Denizen Works has made a bold reinterpretation of the traditional Highland retreat with Hundred Acre Wood on the banks of Loch Awe

In the 1840s privileged families began spending the summer in the Highlands, immersing themselves in leisure activities such as shooting, fishing, exploring and entertaining family and friends. This fashion came to be known as the ‘Highland Season’. It was initiated by the romantic writings of Walter Scott, and fuelled by the patronage of Queen Victoria and Prince Albert, reaching its zenith around 1880. 

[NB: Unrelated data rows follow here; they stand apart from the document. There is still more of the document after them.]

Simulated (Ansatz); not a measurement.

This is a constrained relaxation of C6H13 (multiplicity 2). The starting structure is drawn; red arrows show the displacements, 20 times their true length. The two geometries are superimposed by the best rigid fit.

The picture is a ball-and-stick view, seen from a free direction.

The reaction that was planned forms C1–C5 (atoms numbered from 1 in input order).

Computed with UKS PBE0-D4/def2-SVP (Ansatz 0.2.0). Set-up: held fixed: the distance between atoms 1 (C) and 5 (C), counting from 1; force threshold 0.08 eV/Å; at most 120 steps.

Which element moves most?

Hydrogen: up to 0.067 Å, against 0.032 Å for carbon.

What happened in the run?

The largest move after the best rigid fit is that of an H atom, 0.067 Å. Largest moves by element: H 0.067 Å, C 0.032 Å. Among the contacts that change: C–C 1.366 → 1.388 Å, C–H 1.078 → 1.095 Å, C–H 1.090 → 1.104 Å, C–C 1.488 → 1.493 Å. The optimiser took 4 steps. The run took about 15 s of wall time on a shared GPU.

The building frenzy that accompanied this seasonal influx of visitors produced a new type, the Highland retreat, which soon gained conspicuous presence on the barren hillsides and isolated loch sides. Its accommodation was designed explicitly for entertaining groups – something between a country house and a shooting bothy. Such commissions also provided a vehicle for exploring the ‘true’ nature of Highland architecture. We have inherited the splendid results of this heady period of building; from Scott’s own baronial version of the Gothic Revival at Abbotsford (1814), through the fairy tale turreted excesses of John Rhind’s Ardverikie House (1878), to the simple neo-medieval restraint of Robert Lorimer’s Ardkinglas House (1906).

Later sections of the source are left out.